The need for sharing structured data
As more and more applications are data-driven, being able to share semi-structured data seamlessly becomes an absolute necessity. Building social networking applications or semantic wikis, for instance, relies today mostly on the capability to share, integrate and redistribute heterogeneous pieces of data across large sets of users. Supporting semi-structured data sharing is especially crucial in a learning context, where students are often expected to contribute highly-structured content (e.g., scientific reports, quizz answers) that is then compared, merged or integrated. However, most of today’s open data sharing infrastructures strongly rely on the availability of third-party online resources (such as DBpedia http://dbpedia.org/) that are not always available in rural or remote contexts. Our project will help teachers and students in two specific ways: i) we will build an open software infrastructure to more easily share and integrate semi-structured data locally in ad-hoc contexts and ii) we will build mechanisms to then seamlessly integrate the contributed data into global data sharing platforms.

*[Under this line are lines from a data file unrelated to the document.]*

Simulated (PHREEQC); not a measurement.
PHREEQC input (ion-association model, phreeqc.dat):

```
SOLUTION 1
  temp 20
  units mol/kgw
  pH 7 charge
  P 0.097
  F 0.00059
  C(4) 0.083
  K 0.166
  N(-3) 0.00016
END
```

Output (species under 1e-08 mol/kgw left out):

Entity Registry System (ERS) as a solution
An entity registry is a software that associates data to a uniquely identified entity. For instance, the DNS registry associates a list of IPs to the uniquely identified site “wordpress.com”. In contrary to standard registries that are centralised and read-mostly, ERS is an innovative registry which is designed to be read/write, track the provenance of the contributions and be usable offline and online. This registry creates a global data space where every user is able to say something about any entity. Just like Wikis allows for the collaborative of a web site, ERS will enable the collaborative editing of a registry on a de-centralised basis. The data associated to en entity is its description, recorded as RDF data. By using this open standard, ERS benefits from an open and supported stack of protocols and can also easily interact with other data sets published under the same standards.
ERS is designed around three type of components:
- Contributor: Contributors read and edit the content of the registry. They may create and delete entities, look for entities, and contribute to the description of entities. Every contribution is identified by the contributor name so that the collectively-created description of an entity can be traced back to individual contributors. Contributors are free to make any statement about any entity in the system. They use a local data-store in which they persist their contributions to the description of the entities. They may also cache the contributions of others when appropriate.
- Bridge: Bridges do not directly contribute to the content of the registry. They are used to connect isolated closed networks and improve the availability of the individual descriptions shared by the contributors. Bridges can theoretically store content coming from any contributor, but will typically store the data only for a limited amount of time.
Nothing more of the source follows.